Canadian Air Cargo, the freight division of Canadian Airlines International Ltd., plans a major increase in freight capacity between North America and Europe when the carrier begins serving nine European cities in the spring.

Ian Bootle, vice president for cargo, said here the airline's freight between Canada and the United Kingdom alone is expected to rise by almost 40 percent this year.Introduction of a new fleet of Boeing 767-300ER aircraft will enable the airline to achieve the growth targets. With 12 tons of cargo capacity each, the new planes almost double Canadian Airlines' trans-Atlantic cargo capacity. The carrier also will use McDonnell Douglas DC-10-30 aircraft with 15 tons freight capacity on some routes.

When Canadian Airlines introduces its summer schedule April 29, it will operate 20 scheduled flights weekly linking London Gatwick with Toronto, Ottawa, Calgary, Edmonton and Vancouver and three weekly flights between Manchester and Toronto.

Other European cities served will be Frankfurt and Munich in West Germany, Rome and Milan in Italy, Paris, Amsterdam and Copenhagen.

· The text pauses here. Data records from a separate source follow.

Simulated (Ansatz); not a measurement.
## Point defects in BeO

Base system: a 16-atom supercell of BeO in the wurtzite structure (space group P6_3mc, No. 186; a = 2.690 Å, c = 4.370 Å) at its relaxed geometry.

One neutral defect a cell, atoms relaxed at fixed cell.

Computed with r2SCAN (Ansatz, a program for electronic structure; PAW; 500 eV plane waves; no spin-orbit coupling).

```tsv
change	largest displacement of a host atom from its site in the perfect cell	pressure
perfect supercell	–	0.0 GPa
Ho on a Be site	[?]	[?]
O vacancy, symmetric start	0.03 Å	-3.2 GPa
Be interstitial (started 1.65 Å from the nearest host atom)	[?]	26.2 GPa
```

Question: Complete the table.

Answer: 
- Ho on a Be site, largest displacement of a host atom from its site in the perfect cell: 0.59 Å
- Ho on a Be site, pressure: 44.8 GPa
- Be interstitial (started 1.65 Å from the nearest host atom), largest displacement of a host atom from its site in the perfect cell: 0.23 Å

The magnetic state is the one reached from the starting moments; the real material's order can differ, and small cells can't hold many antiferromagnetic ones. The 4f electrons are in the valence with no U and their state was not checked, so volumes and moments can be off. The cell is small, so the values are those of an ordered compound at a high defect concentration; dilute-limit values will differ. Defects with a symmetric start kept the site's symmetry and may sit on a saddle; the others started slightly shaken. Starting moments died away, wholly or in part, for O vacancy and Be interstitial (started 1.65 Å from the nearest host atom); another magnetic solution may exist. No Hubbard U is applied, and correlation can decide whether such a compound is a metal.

Canadian Airlines also has created a new position of regional manager for Europe. Paul Norris, formerly U.K. manager with Canadian Air Cargo, has been appointed to the post.

In the United Kingdom the airline expects its cargo growth to be aided by a 3.5 million ($5.6 million) redevelopment program. Skycare, its handling agent at London's Gatwick and Heathrow airports, is undertaking at its cargo facilities.

The airline will also operate a new fleet of trucks, each capable of carrying four pallets, to transfer cargo between the two airports. This could be particularly useful if Mr. Bootle's plan to establish interline arrangements with Far East and other airlines succeeds.

Developments in Canada are also expected to contribute to the airline's cargo growth strategy. Canadian Airlines is spending $1 million modernizing freight facilities at Toronto's Pearson International Airport and expanding its road trucking operations.